A Lithuanian man, Evaldas Rimasauska, conned Google and Facebook into transferring over $100m into accounts he controlled.
He sent fake invoices to Google and Facebook between 2013 and 2015.
Mr Rimasauskas and his associates posed as Quanta Computer, a hardware company based in Taiwan that had done business with Facebook and Google.
M r Rimasauskas pleaded guilty to wire fraud in federal court in Manhattan, where Judge George B Daniels said the charge could carry as many as 30 years in prison and a fine up $1m or twice the crime’s proceeds.
In a statement, Geoffrey S Berman, the US attorney for the Southern District of New York, said: “As Evaldas Rimasauskas admitted today, he devised a blatant scheme to fleece US companies out of $100m, and then siphoned those funds to bank accounts around the globe.”
Mr Rimasauskas was extradited from Lithuania to the United States in 2017.
In a court appearance, Mr Rimasauskas said that he had knowingly participated in fraud and that his role was to set up the bank accounts to facilitate the scheme, Bloomberg reported.

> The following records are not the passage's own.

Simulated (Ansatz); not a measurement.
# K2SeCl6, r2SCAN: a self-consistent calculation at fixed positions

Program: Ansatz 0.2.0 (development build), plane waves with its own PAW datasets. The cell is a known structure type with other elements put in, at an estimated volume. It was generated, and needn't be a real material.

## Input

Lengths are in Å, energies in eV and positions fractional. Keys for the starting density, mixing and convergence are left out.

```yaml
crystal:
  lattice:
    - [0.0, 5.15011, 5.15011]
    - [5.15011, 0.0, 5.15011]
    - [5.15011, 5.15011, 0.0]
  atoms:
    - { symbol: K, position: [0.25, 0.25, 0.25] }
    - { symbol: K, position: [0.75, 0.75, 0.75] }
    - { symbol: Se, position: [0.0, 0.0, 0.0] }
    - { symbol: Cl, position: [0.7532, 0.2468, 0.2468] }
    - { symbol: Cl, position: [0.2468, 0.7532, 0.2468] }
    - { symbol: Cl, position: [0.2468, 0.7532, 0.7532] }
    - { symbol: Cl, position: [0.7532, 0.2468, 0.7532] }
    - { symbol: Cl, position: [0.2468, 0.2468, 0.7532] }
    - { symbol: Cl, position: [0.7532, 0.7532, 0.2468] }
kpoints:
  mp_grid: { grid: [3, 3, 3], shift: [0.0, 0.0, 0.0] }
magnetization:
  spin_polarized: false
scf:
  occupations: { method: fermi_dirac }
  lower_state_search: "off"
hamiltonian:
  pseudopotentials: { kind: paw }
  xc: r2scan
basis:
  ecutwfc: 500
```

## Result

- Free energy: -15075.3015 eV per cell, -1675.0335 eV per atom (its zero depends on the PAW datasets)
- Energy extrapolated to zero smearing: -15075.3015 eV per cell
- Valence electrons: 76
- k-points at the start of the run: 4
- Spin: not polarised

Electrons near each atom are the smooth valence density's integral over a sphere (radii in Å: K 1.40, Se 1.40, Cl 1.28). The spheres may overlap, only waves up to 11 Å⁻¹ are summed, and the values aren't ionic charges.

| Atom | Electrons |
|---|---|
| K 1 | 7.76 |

After money was wired from the tech companies to the bank accounts in Cyprus and Latvia, the Justice Department said in its statement, Mr Rimasauskas “caused the stolen funds to be quickly wired into different bank accounts in various locations throughout the world, including Latvia, Cyprus, Slovakia, Lithuania, Hungary, and Hong Kong.”
In emailed statements Sunday, Facebook said the company had “recovered the bulk of the funds shortly after the incident and has been cooperating with law enforcement in its investigation”.
Google said it had “detected this fraud and promptly alerted the authorities. We recouped the funds and we’re pleased this matter is resolved”.